Aug 15 23:31:36 tools-db-1 systemd[1]: Failed to start mariadb database server.
Aug 15 23:31:36 tools-db-1 systemd[1]: mariadb.service: Consumed 1.725s CPU time.

@Andrew noticed that the data volume was not mounted.

  • /etc/fstab was totally wrong so the volume didn't remount on reboot. It had an invalid volume uuid and also mounted to the wrong place (mariadb expected /srv/labsdb)
  • we need updated docs about how to properly validate replication before switching to r/w
  • we need updated docs about failover should that be necessary
bd808 triaged this task as High priority.Aug 16 2023, 12:09 AM
bd808 added a project: cloud-services-team.
bd808 added a subscriber: fnegri.

Outage is over, but the config drift and runbook status seem worthy of leaving this open and high priority. Hopefully @fnegri can make time to update things or delegate to someone.
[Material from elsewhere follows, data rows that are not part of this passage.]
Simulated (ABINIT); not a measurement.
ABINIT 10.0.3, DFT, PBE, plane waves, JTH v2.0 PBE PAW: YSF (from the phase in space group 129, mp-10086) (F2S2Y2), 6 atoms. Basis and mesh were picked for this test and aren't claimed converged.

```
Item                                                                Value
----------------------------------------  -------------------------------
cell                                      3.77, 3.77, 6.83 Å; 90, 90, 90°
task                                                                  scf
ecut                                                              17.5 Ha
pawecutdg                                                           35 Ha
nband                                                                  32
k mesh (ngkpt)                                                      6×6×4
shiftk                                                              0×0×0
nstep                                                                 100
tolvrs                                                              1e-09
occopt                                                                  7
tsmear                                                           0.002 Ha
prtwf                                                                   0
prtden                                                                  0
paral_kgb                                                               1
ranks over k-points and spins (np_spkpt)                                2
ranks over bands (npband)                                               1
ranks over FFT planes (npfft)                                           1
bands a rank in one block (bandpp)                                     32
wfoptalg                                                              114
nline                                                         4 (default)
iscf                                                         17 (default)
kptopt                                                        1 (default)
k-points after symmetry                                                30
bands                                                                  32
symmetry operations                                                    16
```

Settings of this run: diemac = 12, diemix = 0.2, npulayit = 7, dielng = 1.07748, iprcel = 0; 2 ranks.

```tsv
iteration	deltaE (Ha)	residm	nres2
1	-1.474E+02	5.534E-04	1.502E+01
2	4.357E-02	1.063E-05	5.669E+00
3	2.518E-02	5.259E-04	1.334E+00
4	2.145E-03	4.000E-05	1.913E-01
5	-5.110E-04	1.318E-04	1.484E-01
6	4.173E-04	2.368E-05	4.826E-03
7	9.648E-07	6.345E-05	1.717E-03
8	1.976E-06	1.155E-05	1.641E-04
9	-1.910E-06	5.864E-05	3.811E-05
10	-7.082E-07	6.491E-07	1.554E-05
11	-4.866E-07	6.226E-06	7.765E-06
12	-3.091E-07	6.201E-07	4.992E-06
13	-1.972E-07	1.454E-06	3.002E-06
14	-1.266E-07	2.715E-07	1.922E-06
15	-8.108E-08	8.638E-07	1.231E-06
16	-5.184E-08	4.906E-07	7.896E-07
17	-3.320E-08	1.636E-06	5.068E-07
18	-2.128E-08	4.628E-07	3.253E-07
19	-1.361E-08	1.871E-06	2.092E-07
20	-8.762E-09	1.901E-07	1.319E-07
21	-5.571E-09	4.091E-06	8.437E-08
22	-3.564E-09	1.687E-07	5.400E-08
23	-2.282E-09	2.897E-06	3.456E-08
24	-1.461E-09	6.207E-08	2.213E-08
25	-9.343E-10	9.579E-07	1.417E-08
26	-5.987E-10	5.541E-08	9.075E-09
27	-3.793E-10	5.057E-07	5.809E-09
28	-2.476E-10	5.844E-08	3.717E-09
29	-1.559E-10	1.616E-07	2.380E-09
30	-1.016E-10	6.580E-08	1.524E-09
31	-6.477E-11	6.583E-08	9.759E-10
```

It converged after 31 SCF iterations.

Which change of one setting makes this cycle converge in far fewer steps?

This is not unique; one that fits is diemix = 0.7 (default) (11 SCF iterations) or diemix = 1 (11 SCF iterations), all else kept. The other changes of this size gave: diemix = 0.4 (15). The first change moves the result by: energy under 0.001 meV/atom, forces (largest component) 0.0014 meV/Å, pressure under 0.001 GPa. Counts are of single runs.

We should also move this alert(s) from icinga to alertmanager

@bd808 agreed, I'm claiming this and will look at it next week when I'm back from holidays!

Sorry for the trouble, I'm pretty sure I did reboot both hosts a few times without seeing issues with /etc/fstab, not sure what happened this time!

I will also update the failover docs, though that's harder to test. We might schedule a planned failover as a test.

I did a big refresh of the ToolsDB admin docs at https://wikitech.wikimedia.org/wiki/Portal:Data_Services/Admin/Toolsdb

I also created T344719 and T344717 to road-test the new procedures I have written.

We should also move this alert(s) from icinga to alertmanager

This is tracked in T313030.